- Daily Zen
A lot of us are at a point in our lives where there is a constant battle between where we are standing and where we’d like to be next. It has less about making millions or earning a title, and more to dowith what we have fogged our heads with – where we’d like to be 10 years down the line. The reality is that we don’t know where we’ll end up because we keep looking in the wrong places!
We need to think little about tomorrow, and only about today. Whether you’re the CEO of a startup company, or the executive in a Fortune 500 company, you don’t need to worry about what might happen. Because, in the path to success, one is guaranteed to face a few bumps along the way. It could be minor distractions in the form of a co-founder pulling out, or major ones such as a pending lawsuit that threatens the stability of the business. No matter what stage your business or life is in, bumps ought to happen. So, when you constantly worry about tomorrow, you’ll keep missing the opportunities that the present gives to you.
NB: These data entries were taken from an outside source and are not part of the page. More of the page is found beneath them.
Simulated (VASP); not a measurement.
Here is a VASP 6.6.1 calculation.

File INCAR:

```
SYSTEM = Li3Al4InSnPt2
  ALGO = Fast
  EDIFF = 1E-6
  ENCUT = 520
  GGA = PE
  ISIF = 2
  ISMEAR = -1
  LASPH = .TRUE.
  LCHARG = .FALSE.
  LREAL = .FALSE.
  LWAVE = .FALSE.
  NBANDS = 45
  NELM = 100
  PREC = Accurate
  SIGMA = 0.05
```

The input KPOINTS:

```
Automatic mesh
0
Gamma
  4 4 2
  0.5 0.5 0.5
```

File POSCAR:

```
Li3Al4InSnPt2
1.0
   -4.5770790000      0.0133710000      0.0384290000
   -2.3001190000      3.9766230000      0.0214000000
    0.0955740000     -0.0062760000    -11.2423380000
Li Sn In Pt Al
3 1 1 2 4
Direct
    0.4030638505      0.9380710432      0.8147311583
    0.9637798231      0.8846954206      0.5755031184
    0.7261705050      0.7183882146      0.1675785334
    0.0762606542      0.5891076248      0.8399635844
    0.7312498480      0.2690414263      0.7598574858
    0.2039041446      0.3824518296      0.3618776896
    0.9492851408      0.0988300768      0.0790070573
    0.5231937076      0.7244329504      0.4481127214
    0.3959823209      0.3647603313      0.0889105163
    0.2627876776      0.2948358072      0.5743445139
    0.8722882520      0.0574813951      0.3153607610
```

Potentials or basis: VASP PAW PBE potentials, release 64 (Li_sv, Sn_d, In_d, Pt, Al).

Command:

Peter Thiel the billionaire co-founder of PayPal and Palantir, as well as a powerful venture capitalist and hedge fund manager, says that none of his success would have happened if he had blindly followed in the footsteps of others. During a commencement speech at Hamilton College on Sunday, he urged graduate students to avoid trusting wisdom of the crowds and to live in the moment. Carpe Diem! Enjoy live and live in the moment without thinking too much of the future. Learn as if you were to live forever.
“The best way to take this as advice is to do exactly the opposite. Live each day as if you will live forever. That means, first and foremost, that you should treat the people around you as if they too will be around for a very long time to come. The choices that you make today matter, because their consequences will grow greater and greater.”
For business leaders, being able to focus on the present is crucial. While, we cannot put a blind eye to the consequences of the choices we make today, we also cannot dwell on the future and ignore the present. It is especially necessary given the rapidly-changing and ambiguous nature of businesses requires leadership style where it’s Carpe Diem, or seize the day. It helps in three ways:
It helps leaders immediately recognize risk as an opportunity rather than a problem set into the future. By exploiting opportunities, leaders can sustain a competitive advantage.
Whether you’re a Yale graduate or a community college pass out, no exact blueprint to business success will last long. It’s all about constantly adapting and improvising, and influencing people by providing purpose and motivation to ensure success.
Success is predicated on execution with speed. In today’s rapidly-changing business world, leaders must be decisive, focused and must leverage resources swiftly.